George W. Bush and Dick Cheney inside the presidential limousine in February 2008. (photo: The U.S. National Archives/Flickr)
George W. Bush and Dick Cheney inside the presidential limousine in February 2008. (photo: The U.S. National Archives/Flickr)


Yes, Bush Was That Bad

By Corey Robin, Jacobin

22 October 17


Can we please stop rehabilitating Republican ghouls?

ack in March 2016, I made a prediction:

If, God forbid, Trump is elected, some day, assuming we’re all still alive, we’ll be having a conversation in which we look back fondly, as we survey the even more desultory state of political play, on the impish character of Donald Trump. As Andrew March said to me on Facebook, we’ll say something like: What a jokester he was. Didn’t mean it at all. But, boy, could he cut a deal.

When I wrote that, I was thinking of all the ways in which George W. Bush, a man vilified by liberals for years, was being rehabilitated, particularly in the wake of Trump’s rise.

Thursday’s speech, in which Bush obliquely took on Trump, was merely the latest in a years-long campaign to restore his reputation and welcome him back into the fold of respectability.

Remember when Michelle Obama gave him a hug?

That was step two or three. This week’s speech was step four.
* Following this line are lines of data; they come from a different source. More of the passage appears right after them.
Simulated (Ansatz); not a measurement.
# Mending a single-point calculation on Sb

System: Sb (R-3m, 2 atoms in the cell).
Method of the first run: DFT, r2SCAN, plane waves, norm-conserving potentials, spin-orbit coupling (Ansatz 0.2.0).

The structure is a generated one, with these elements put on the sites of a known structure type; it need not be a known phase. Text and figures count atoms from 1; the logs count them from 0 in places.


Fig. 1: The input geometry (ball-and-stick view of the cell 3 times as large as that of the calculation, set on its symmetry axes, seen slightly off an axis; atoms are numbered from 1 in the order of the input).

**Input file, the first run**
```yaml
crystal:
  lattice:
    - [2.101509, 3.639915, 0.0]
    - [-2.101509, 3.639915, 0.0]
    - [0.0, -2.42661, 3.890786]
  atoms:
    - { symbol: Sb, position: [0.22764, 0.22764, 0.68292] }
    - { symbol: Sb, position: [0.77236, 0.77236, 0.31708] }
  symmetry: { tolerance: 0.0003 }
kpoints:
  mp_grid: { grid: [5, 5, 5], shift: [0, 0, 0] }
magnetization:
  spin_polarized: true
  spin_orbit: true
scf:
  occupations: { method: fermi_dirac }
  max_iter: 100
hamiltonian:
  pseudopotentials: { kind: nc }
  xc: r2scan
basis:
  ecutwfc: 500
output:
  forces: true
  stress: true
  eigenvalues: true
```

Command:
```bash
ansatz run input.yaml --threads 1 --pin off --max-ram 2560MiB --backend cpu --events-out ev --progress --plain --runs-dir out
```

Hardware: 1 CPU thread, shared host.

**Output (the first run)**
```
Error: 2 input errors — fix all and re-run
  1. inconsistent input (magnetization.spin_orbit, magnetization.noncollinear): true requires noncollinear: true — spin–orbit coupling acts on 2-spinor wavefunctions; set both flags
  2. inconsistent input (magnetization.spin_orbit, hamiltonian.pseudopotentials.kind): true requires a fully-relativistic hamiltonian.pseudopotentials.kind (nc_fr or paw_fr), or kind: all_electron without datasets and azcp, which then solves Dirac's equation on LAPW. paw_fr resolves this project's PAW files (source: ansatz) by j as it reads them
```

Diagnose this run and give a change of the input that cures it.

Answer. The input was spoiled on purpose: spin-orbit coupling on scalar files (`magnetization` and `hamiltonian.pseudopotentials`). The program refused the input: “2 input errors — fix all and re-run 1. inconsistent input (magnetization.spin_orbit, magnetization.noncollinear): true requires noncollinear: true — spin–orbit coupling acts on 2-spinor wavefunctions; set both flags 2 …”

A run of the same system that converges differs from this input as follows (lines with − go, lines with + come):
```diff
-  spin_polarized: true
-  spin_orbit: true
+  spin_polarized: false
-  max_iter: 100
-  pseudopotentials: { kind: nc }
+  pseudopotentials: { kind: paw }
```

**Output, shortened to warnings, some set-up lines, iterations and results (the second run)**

For years prior to that, our image of Bush was emblazoned by the memory of not only the Iraq War, which killed hundreds of thousands of people, of not only the casual violence, the fratboyish, near-sociopathic, irresponsibility, of Bush’s rhetoric of war (remember when, after the Iraq War was over, in June 2003, Bush turned to his administrator general there, Jay Garner, and said, “Hey, Jay, you want to do Iran?”). It was also imprinted with the memory of the laziness and incuriosity, the buoyant indifference, that got us into war, not just the Iraq War but also the war on terror (the original sin of it all, if you ask me) in the first place.

All those now pining for the pre-9/11 George W. Bush, a man who took his responsibilities to the nation — and his duty to its people — seriously, an anti-Trump who, whatever his many flaws, at least had a sense of the gravitas of his office and its burdens, might want to have a read-through to what was going down in the Bush administration circa August 2001.

Roemer then asked Tenet if he mentioned Moussaoui to President Bush at one of their frequent morning briefings. Tenet replied, “I was not in briefings at this time.” Bush, he noted, “was on vacation.” He added that he didn’t see the president at all in August 2001. During the entire month, Bush was at his ranch in Texas. “You never talked with him?” Roemer asked. “No,” Tenet replied. . . .
And there you have it. National Security Adviser Condoleezza Rice has made a big point of the fact that Tenet briefed the president nearly every day. Yet at the peak moment of threat, the two didn’t talk at all. At a time when action was needed, and orders for action had to come from the top, the man at the top was resting undisturbed.
Throughout that summer, we now well know, Tenet, Richard Clarke, and several other officials were running around with their “hair on fire,” warning that al-Qaida was about to unleash a monumental attack. On Aug. 6, Bush was given the now-famous President’s Daily Brief (by one of Tenet’s underlings), warning that this attack might take place “inside the United States.” For the previous few years — as Philip Zelikow, the commission’s staff director, revealed this morning — the CIA had issued several warnings that terrorists might fly commercial airplanes into buildings or cities.
And now, we learn today, at this peak moment, Tenet hears about Moussaoui. Someone might have added 2 + 2 + 2 and possibly busted up the conspiracy. But the president was down on the ranch, taking it easy. Tenet wasn’t with him. Tenet never talked with him. Rice — as she has testified — wasn’t with Bush, either. He was on his own and, willfully, out of touch.

But now that’s all forgotten. Or being forgotten.

It may be, however, when it comes to Trump’s rehabilitation, that things will move faster than I predicted, that Trump won’t have to wait as long as Bush to get out of the doghouse.

After all, Sean Spicer is now up at Harvard, tutoring the hopefuls of tomorrow’s ruling class.

And just after Roy Moore got the Senate nomination in Alabama, Paul Begala was quoted in Politico: “What do they say in recoveries? You have to hit bottom? I thought that, with Trump, they [the GOP] hit bottom. But, apparently not, because Moore is worse.”

And there you have it, the stage is already being set. Given the relentless march rightward of the Republican Party, there will always be something worse waiting in the wings, something worse that will inevitably furnish Trump with a retrospective glow — even though it was Trump who set the stage for that something worse, in the same way that it was Bush who set the stage for Trump.

So, here’s a message to everyone on Twitter or Facebook saying, gee, I never thought I’d be saying this, but next to Trump, George W. Bush really isn’t so bad: one day, I promise you, I guarantee you, you will be saying, gee, I never thought I’d be saying this, but next to TK [that’s editor-speak for “to come”], Trump really isn’t so bad.

Unless, that is, you get out of this terrible habit of burnishing the past — something you can only do because it’s no longer in front of you — and dehistoricizing the present.